It's certainly more than appropriate for an album whose glutinous one-world sentiments are signalled both by the title-track "One Wish (for Christmas)" - yes, it's for world peace, just imagine that - and by the subtitle The Holiday Album, which plays to the contemporary American vogue for "inclusivity" and not wanting to seem disdainful of other, less fortunate religions, by replacing references to Christmas with the mealy-mouthed term "the holiday season". Although Whitney, well-known for her gospel roots, is obviously Christian to her toenails, she goes out of her way here to broaden her seasonal felicitations/overseas market (delete according to cynicism) with a pan-theological attitude that finds her, in "The Christmas Song", wishing listeners not just "Merry Christmas" but "Happy Hanukkah" and even "Happy Kwanzaa" . In Whitney's world, we can all join in!
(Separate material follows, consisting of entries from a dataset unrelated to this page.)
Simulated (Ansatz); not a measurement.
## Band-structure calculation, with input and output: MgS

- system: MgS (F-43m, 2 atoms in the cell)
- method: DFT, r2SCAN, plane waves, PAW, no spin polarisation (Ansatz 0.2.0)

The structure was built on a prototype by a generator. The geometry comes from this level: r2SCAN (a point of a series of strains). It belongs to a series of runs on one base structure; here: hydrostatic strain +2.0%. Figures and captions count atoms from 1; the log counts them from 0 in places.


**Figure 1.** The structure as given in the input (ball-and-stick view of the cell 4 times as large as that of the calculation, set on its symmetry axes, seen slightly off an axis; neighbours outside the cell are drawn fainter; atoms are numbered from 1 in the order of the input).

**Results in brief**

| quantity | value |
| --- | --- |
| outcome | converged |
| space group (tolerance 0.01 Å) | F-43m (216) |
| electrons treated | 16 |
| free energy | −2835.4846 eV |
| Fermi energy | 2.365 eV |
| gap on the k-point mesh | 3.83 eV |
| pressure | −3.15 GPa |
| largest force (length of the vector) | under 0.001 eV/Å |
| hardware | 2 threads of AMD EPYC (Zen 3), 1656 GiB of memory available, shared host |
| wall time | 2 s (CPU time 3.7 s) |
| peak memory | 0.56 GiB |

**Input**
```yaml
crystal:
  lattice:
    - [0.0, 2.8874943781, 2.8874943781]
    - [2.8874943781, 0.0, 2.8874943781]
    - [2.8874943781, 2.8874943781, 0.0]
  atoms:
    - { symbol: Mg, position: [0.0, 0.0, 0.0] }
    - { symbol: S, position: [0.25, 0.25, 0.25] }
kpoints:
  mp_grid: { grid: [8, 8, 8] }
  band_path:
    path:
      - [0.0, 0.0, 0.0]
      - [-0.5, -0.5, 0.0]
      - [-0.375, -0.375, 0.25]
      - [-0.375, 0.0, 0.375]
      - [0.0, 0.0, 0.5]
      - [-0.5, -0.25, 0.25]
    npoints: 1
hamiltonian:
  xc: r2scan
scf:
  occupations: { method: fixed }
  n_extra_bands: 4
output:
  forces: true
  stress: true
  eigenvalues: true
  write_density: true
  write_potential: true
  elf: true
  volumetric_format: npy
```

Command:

On most of the tracks, she's working here with producer Mervyn Warren, whose arrangements are ambitious without being too overbearing. "Have Yourself A Merry Little Christmas" and a medley of "Deck the Halls/Silent Night" are virtually perfect in conception and execution, the latter involving a subtle balance of piety and conviviality within a fusion-funk setting, and Whitney for once restraining her more far-fetched vocal strategies. (Warren himself, it transpires, is a gifted singer too, single-handedly overdubbing a vocal arrangement to "O Come, O Come, Emmanuel" that sounds like all of Take Six at once). Elsewhere, she's not so self-effacing: you'd be amazed at how many syllables she can cram into the word "Noel", and there's an extraordinary "dab-a-doo-be" scat insertion in "The Christmas Song" just prior to the line "Santa's on his way". There's also an interesting vocal mid-section to "Little Drummer Boy", built on the percussive possibilities of the song's "pa-rup-a-pum-pum" motif (although we'll draw a discreet veil over the inclusion of daughter Bobbi Kristina Brown on the song's first verse, which should come with a diabetic warning).

Whitney's vocal excesses reach their apex (or nadir) on "I'll Be Home for Christmas", which features a quite absurd bout of sustained elision. It's impressive, but utterly unsuited to material more deserving of humble warmth and homely sincerity than the orgasmic ecstasy the prospect seems to stir in Whitney.